Encoder: is the a RNN with input as source sentences. The output can be the output array at the final time-step (t) or the hidden states (c, h) or both, depends on the encoder decoder framework setup. The aim of encoder is to capture or understand the meaning of source sentences and pass the knowledge (output, states) to encoder for prediction.

Decoder: is another RNN with input as target sentences. The output is the next token of target sentence. The aim of decoder is to predict the next word, with a word given in the target sentence.

steps to train a seq2seq model:

Word/Sentence representation: this includes tokenize the input and output sentences, matrix representation of sentences, such as TF-IDF, bag-of-words.
Word Embedding: lower dimensional representation of words. With a sizeable corpus, embedding layers are highly recommended.
Feed Encoder: input source tokens/embedded array into encoder RNN (I used LSTM in this post) and learn the hidden states
Connect Encoder & Decoder: pass the hidden states to decoder RNN as the initial states
Decoder Teacher Forcing: input the sentence to be translated to decoder RNN, and target is the sentences which is one word right-shifted. In the structure, the objective of each word in the decoder sentence is to predict the next word, with the condition of encoded sentence and prior decoded words. This kind of network training is called teacher forcing.

However, we can’t directly use the model for predicting, because we won’t know the decoded sentences when we use the model to translate. Therefore, we need another inference model to performance translation (sequence generation).

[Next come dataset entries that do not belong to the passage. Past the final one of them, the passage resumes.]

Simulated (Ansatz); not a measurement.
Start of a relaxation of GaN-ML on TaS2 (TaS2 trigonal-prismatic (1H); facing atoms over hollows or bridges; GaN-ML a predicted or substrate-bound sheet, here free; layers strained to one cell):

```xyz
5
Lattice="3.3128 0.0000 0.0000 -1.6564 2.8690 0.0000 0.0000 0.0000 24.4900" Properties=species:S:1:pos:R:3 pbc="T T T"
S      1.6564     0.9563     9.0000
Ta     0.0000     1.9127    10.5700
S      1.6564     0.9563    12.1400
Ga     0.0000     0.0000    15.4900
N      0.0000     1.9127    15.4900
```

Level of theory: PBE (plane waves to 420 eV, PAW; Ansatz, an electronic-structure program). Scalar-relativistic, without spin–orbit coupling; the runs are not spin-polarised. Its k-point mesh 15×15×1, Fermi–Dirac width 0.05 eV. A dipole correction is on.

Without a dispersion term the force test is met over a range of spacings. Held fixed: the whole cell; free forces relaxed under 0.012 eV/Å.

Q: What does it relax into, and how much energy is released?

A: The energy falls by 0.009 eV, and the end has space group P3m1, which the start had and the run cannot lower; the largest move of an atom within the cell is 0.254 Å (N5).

steps to infer a seq2seq model:

Encoding: feed the processed source sentences into encoder to generate the hidden states
Decoding: the initial token to start is <s>, with the hidden states pass from encoder, we can predict the next token.
Token Search:
- for each token prediction, we can choose the token with the most probability, this is called greedy search. We just get the best at current moment.
- alternatively, if we keep the n best candidate tokens, and search for a wider options, this is called beam search, n is the beam size.
- the stop criteria can be the <e> token or the length of sentence is reached the maximal.